Met my goal tonight on the second novel and stopped writing with the muse(s) still chattering. It’s been a little over a month since I finished edits on Book of Icons (now that you know that it has a name, that makes it legit), and I’ve received a response from every agent and publisher I queried. I’ll say one thing for rejections in this season: they’re awful timely. Grieved as I was a few days ago when I received the last one (and those of you unlucky enough to have befriended me on Facebook and suffer live action roleplaying photographs as well as childish rants, forgive me), there was one line in particular from the letter that made me feel something totally inappropriate: triumph.
The publisher claimed that they did not feel my novel would be a “commercial success” in the current market. It’s a form letter and I’m not taking it (too much) to heart, but I can’t help but feel that when I look at the current market, when I discard book after book after book after only three chapters reading, that while of course I’m writing because I want to be read, I’d rather it were for the right reasons, by the right people. If to be commercially successful I’ve got to scrap whimsy (which isn’t to say I believe that I do), I’m not gonna. I joke big time about writing lusty vampire fiction because it seems to me when agents say they want fantasy they don’t mean epic, and when they do, they want Robert Jordan. But while there are some gals who are writing urban fantasy in a seriously spectacular way, those aren’t the dreams I’m dreaming.

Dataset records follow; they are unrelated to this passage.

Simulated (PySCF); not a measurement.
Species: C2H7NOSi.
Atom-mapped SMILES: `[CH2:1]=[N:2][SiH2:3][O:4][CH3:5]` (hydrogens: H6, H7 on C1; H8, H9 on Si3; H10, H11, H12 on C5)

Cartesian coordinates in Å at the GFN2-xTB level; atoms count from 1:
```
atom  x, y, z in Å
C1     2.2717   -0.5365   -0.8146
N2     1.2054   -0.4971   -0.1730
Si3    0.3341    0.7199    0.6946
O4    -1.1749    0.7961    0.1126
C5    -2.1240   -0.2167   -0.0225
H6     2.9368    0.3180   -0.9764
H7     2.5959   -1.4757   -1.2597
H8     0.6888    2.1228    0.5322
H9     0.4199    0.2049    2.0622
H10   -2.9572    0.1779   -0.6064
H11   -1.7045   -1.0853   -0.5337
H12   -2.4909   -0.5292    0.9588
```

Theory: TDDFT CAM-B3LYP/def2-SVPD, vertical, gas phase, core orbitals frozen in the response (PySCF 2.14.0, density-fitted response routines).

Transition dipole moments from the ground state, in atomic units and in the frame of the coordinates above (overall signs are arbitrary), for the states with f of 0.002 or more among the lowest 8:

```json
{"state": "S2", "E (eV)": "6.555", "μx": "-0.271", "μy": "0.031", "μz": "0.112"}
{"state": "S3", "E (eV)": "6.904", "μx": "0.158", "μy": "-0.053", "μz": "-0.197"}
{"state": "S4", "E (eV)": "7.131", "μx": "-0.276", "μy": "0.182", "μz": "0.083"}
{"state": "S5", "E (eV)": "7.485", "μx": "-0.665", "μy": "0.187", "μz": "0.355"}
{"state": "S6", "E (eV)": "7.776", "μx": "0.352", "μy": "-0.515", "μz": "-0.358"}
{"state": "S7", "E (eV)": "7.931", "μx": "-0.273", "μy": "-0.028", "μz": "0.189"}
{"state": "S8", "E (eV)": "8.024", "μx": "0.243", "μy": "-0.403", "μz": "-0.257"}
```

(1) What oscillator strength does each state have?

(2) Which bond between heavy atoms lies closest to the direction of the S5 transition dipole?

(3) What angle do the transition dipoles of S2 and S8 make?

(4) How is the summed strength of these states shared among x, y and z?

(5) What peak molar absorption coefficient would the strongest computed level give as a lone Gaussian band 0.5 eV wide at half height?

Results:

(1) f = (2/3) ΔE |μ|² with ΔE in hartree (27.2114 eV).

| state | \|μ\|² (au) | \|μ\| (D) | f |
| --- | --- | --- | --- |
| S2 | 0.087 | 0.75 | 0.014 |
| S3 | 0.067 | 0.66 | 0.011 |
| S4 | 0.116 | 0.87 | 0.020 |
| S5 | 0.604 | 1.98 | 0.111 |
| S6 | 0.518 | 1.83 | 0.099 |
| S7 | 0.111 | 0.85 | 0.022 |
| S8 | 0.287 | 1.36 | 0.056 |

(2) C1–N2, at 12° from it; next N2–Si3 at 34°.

I’d be lying if I said I didn’t want to make money, didn’t want to make it big. But I can’t be something I’m not, can’t write what my heart isn’t in. And for now, it’s this story, this girl who is more than she appears to be and more still. It’s spinning folktales fat as spiders that in turn spin themselves, my cob-webbed brain resurrecting all of the things that I love best about living and reading, licking and sticking and pinning them on the page like postage stamps or luna moths. I’m writing for me. For now.